Friday, February 14, 2014

SEC Litigation Releases: Week in Review

SEC Charges James Y. Lee for Defrauding His Advisory Clients, February 14, 2014, (Litigation Release No. 22927)

According to the complaint (PDF), James Y. Lee defrauded his advisory clients in several ways including "charg[ing] some clients fees...based on false performance and conceal[ing] from them that they had actually incurred realized losses," failing to disclose information about his background including"a criminal conviction for embezzlement and an SEC cease-and-desist order for his role in illegal unregistered penny stock offerings," and misleading "clients about his promise to share in realized losses and the risks of his options trading strategy."  The SEC has charged Lee with violating the antifraud provisions of the securities laws and seeks "a permanent injunction as well as disgorgement, prejudgment interest and civil penalties." The complaint also names "several relief defendants including Lee's girlfriend, his son and his close business associate as well as their respective companies."
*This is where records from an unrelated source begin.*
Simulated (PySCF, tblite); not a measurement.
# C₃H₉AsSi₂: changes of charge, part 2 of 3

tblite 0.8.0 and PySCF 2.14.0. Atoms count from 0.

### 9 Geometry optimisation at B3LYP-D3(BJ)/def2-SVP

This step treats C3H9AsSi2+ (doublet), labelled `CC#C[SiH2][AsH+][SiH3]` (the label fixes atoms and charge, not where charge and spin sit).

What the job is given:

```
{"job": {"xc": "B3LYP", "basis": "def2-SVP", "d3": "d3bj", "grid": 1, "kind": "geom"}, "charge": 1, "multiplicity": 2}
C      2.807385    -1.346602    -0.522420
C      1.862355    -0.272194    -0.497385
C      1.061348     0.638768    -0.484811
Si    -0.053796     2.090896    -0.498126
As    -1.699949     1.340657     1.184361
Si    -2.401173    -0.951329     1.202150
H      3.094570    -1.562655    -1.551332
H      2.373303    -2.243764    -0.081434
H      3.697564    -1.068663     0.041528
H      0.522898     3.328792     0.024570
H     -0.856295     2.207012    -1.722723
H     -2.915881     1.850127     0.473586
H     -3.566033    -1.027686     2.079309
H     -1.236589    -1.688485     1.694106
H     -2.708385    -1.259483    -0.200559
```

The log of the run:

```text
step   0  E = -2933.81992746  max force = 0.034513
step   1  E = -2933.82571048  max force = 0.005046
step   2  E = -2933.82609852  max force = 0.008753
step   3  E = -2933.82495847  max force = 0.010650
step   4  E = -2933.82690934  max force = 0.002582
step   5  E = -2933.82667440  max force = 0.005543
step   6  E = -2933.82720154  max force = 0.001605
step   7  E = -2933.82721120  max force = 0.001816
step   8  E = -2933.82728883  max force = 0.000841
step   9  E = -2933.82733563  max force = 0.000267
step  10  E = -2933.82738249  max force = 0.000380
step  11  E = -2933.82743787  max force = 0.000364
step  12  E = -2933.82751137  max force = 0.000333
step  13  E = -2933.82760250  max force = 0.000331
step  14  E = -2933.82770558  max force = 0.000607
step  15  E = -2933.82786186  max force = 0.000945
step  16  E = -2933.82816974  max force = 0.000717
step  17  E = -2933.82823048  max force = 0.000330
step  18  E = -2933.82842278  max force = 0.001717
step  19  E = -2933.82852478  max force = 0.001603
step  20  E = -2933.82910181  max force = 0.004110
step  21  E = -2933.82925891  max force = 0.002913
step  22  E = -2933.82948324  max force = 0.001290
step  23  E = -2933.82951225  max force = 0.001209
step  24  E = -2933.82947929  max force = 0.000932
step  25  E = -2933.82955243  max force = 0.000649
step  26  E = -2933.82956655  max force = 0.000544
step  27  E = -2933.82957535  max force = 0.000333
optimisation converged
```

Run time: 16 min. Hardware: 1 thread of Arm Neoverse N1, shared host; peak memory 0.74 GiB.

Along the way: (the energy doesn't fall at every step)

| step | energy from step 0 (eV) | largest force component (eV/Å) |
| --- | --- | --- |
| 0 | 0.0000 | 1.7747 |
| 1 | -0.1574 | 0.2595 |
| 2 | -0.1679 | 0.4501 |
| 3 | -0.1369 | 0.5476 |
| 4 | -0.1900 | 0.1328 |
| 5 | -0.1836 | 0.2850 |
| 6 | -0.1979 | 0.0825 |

In a related matter, cease-and-desist proceedings were settled against Ronald E. Huxtable II, for his alleged role in aiding and abetting Lee in charging "certain clients fees for the month of February 2011 based on false performance and conceal[ing] the fact that they had actually incurred net realized losses for that month."

Court Enters Judgments Against All Defendants in Insider Trading Action, February 12, 2014, (Litigation Release No. 22926)

A final judgment was entered against David J. Weishaus in the SEC's insider trading case, SEC v. Thomas C. Conradt, et al. The court had previously entered judgments against Thomas C. Conradt and Trent Martin. According to the SEC, the defendants illegally traded on "material nonpublic information about International Business Machines Corporation's 2009 acquisition of SPSS Inc." The final judgment against Weishaus permanently enjoins him from future violations of the securities laws and orders him to pay over $475,000 in disgorgement, prejudgment interest, and a civil penalty. The final judgments against Conradt and Martin order them to pay over $11,000 combined in disgorgement and prejudgment interest. Furthermore, the SEC has permanently suspended the defendants from "association with any broker, dealer, investment adviser, municipal securities dealer, or transfer agent" and has barred them "from participating in any offering of a penny stock." Conradt has also been suspended "from appearing or practicing before the Commission as an attorney."

SEC Wins Jury Trial Against Connecticut-Based Fund Manager Who Facilitated Petters Ponzi Scheme, February 11, 2014, (Litigation Release No. 22925)

A jury found Marlon M. Quan and his firms Stewardship Investment Advisors LLC, Acorn Capital Group LLC and ACG II LLC "liable for securities fraud in connection with a multi-billion dollar Ponzi scheme operated by...Thomas Petters." The SEC seeks permanent injunction against the defendants as well as disgorgement, prejudgment interest, and financial penalties.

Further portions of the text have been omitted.